Penn State History Lesson: The 2008 Mifflin Streak Lawsuits

The Mifflin Streak is probably one of Penn State’s most unique annual traditions. Each year on the Sunday night before spring finals, students strip into their birthday suits and run down Mifflin Road as the name of tradition implies. With this year’s streak right around the corner, we took a deep dive into the lawsuits regarding the infamous naked run that dates back to 2008.

The lawsuits are particularly noteworthy as they ensure that Mifflin Streak participants cannot get sued for public indecency or get in any form of trouble with the university or police so long as students remain safe and civil.

On May 5, 2008, during the 31st annual Mifflin Streak, thousands of students gathered on Mifflin Road to take part in the annual streak. However, seven students were arrested and charged with lewdness, according to Penn Live.

Five of the seven defendants pleaded guilty in hopes of the charges being reduced, however, the remaining two defendants filed lawsuits. One of the students, then-junior Elizabeth Burke, took her case to court to plead her charges.

Burke went on to a hearing that lasted around five hours. In the end, Centre County Judge Bradley Lunsford dismissed her misdemeanor charge of open lewdness and a summary count of disorderly conduct as there was no concrete evidence proving Burke offended or alarmed anyone, according to an article posted by The Daily Collegian on August 15, 2008.
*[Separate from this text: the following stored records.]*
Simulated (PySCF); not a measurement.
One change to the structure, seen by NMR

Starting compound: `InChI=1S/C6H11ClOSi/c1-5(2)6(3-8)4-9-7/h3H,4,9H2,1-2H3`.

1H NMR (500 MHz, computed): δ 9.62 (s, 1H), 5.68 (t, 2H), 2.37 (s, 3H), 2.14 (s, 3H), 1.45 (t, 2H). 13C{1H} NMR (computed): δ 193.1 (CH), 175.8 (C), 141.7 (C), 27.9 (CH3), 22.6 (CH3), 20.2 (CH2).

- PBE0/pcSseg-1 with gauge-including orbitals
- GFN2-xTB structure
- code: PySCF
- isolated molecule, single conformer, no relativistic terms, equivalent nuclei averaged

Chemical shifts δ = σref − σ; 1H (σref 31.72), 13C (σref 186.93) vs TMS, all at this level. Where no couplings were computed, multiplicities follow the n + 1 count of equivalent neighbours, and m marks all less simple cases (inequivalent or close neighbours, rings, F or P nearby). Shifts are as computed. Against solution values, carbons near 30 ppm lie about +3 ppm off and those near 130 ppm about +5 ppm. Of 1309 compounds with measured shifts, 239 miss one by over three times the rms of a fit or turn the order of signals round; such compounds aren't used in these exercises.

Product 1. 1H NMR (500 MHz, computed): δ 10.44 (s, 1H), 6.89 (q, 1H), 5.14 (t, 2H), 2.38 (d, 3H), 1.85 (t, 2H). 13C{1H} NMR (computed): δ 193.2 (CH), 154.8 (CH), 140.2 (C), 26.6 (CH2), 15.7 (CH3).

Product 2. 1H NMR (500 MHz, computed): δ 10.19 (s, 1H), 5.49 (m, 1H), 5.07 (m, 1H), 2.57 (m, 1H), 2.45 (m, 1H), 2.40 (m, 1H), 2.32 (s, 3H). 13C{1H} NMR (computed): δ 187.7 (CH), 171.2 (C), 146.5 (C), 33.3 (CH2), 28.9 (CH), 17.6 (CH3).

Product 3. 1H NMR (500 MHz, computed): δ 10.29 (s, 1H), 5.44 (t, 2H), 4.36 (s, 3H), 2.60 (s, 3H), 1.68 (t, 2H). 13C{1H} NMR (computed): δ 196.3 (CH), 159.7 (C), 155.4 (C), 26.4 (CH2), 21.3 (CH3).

Sociology professor John Fulton discusses the case in his class SOC001: Intro to Sociology, relating it back to the sociological concepts he teaches throughout the course.

“The original woman who fought the ticket back in 2008 made the argument to the court that there was no offense,” Fulton said. “Essentially, nobody there could be offended because everybody was there to see naked people.”

Fulton emphasizes the idea of social norms and deviance to his students when referring to Burke’s case, explaining the terms in a real-life scenario that hits close to home to Penn Staters.

“I’m trying to demonstrate to my students the idea that norms are dependent on the situation,” Fulton said. “The rules that govern our behavior are called ‘norms’. Our society is really great at coming up with norms that are closely tailored to the situation… I think it’s an interesting sociological phenomenon.”

With this, the social norms regarding public decency change when the Mifflin Streak starts, allowing students to take their clothes off since that is what the crowd expects. Due to the 2008 case, no one can be arrested or charged for the same conviction as Burke, according to Fulton.

At the time of the case, the university was allegedly discussing completely shutting down the annual student run, however, it decided to not take action due to the streak’s historical relevance at Penn State dating back to 1977.

In December 2009, Christopher Ferry who faced the same charges as Burke, filed a lawsuit against the university and five Penn State police officers. After being knocked down by an officer and then tackled to the ground by three others during the 2008 Mifflin Streak, Ferry suffered a concussion, broken collarbone, nerve pain in his right leg, and had to wear a neck brace for two months as a result.

The former student claimed that his shoulder never healed properly, resulting in him filing a lawsuit a year and a half after the fact. Ferry sought more than $150,000 in punitive and compensatory damages.

Ferry filed through the U.S. Middle District Court against then-University Chief of Police Stephen Shelow, officer David E. Bjorkman, officer Melani Median, officer Sean Gorman, and officer Mark Sinisi, according to an article posted by The Daily Collegian on December 8, 2009.

Before the incident occurred, Ferry was on track to secure a scholarship for running from the university as he was “highly successful and skilled runner.” The injuries suffered from the incident “greatly impacted” Ferry’s ability to run, the suit stated.

Two months after the initial suit filed by Ferry, Penn State officials asked a federal judge to drop the case against the university officers.

Between both cases, Penn State was put in an awkward spot as it didn’t want to take away a valuable tradition from the students yet it became a liability nearly three decades after the first recorded Mifflin Streak. Former Vice President for Student Affairs Damon Sims even stopped by the event at least once in previous years to show support to the students, while ensuring safety, according to Fulton.

Since then, Penn State Police decided to stake out Mifflin Road the Sunday before every finals week as a precautionary measure.

So, if you’re thinking about attending the Mifflin Streak this Sunday or plan on streaking, we hope this reassures any hesitation or concerns.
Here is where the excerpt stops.